4)Don’t use the flash when you take pictures of a lioness sitting 2 metres away.
5)Cattle trucks are best left for transporting cattle.
6)Tuck in your shirt when you bungee jump
7)When complete strangers walk toward you, get out of their path. Or you might get a bloody nose.
8)No matter how full a bus / boat seems, there is always room for one more
9)When you tell someone ‘No’ when they ask for money, be prepared to reason why.
10)Everything changes, unless its a ‘samosa’. These triangular meat-filled triangular tasties are the only constants from country to country.
11)Bodha-bodhas, piki-pikis, dala-dalas, so good you have to name them twice.
12)Injeera, one man’s bane.
13)Ethiopian buses help you master the zen art of sleeping on your forearm while sitting at the edge of your seat.
14)Never climb mountains with no rations, and equipped with only 10 hardboiled eggs.
15)Lonely Planet’s inaccuracies make you want to cry sometimes.
16)If you want to be a millionaire, or at least look like one, go become a Somaliland money-changer.
17)A better way to get rich quick is to buy a toilet roll and stand outside a public toilet in Egypt’s tourist sites. At 1 pound per entry, and 10 busloads of 40 pee-filled tourists as your customers, you are set.
18)Don’t mess with tribespeople with sharp teeth, and sharper daggers. Politely refuse when they ask if they can beat you up.
19)Half the world calls it chai, and the other half calls it tea. Someone needs to do a poll and settle on one name. And one teacup size. Preferably a big mug. With milk and sugar.
20)The following anti-mosquito techniques should be used as a step-by-step guide in conjunction with your room stay. (a) spray the closed room with insecticide to excite mozzies. (b) burn a mozzie coil, go for dinner. (c) come back and go on a mozzie killing spree in the room. (d) put on repellent (e) hide inside a mozzie net.

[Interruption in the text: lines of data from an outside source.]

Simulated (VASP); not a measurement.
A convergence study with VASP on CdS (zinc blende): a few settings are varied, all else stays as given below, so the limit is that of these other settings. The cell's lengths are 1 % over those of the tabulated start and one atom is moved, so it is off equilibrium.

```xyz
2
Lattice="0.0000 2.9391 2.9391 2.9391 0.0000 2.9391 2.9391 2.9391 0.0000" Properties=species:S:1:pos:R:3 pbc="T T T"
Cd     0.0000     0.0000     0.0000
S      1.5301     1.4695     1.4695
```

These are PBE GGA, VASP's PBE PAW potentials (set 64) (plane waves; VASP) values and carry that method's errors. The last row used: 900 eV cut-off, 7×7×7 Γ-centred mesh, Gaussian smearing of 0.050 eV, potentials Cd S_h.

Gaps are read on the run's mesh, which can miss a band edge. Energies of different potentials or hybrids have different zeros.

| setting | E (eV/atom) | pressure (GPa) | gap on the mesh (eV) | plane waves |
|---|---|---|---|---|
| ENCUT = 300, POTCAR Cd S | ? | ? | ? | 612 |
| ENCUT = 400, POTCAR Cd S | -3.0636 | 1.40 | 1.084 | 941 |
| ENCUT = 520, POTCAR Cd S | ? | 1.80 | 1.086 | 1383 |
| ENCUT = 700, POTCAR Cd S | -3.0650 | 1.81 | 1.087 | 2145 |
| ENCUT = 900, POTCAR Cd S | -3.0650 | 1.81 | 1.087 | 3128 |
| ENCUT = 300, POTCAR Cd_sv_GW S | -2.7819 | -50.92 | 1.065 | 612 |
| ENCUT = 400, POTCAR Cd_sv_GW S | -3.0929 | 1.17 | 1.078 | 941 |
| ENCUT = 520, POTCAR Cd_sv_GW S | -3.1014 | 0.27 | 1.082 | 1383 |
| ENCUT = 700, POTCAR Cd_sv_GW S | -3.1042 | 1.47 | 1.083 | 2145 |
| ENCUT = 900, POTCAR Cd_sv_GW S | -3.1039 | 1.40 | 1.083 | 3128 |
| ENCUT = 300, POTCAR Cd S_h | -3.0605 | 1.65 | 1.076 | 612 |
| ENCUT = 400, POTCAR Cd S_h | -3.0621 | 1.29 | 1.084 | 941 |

Other random thoughts. I weighed myself, still 69kg =) Peeling skin badly from the beach excursion. Also, by the end of the day, i was something of a hero, having got the wireless router working again. Tomorrow it’s back home.

95 – Backpacker’s lodge

1st Mar, Milimani backpackers & Safari lodge, Nairobi, Kenya
In the morning, i decided i would stay somewhere else besides the New Kenya Lodge, where i had been staying the last 3 times i was in Nairobi. Milimani backpackers was located just outside of town (300 KSH  by cab from the city centre). It was like the Red Chilli back in Kampala, a backpackers enclave that was more well equipped and mod than New Kenya. Where New Kenya had just basic rooms, Milimani backpackers (600 KSH per night) had a bar, its own restaurant, and internet cafe and besides dorms, also had self contained rooms, safari tents and camping grounds for those overlanders.

The crowd were mainly westerners, no doubt here after reading LP’s entries. There were independent backpackers, some in between safaris as well as the regular long term occupants. It was a slightly different atmosphere than New Kenyan, with its regular clientele of Asians, Japanese and Koreans whose guidebooks direct them there. Me im comfortable in either surroundings.

Due to its relatively obscure located outside the city, its was safe. A little expensive too, since unless you walk down to the city centre to self-cater, getting food means buying off the restaurant menu, which is more pricey than eating in town. Still, it was convenient, and the food i had for dinner was pretty good (350 KSH for a chapati, chicken curry and vege). To get into town, its bus number 46 outside around 100-200m down the road, and coming back its 46 taken from the bus stop outside the Hilton.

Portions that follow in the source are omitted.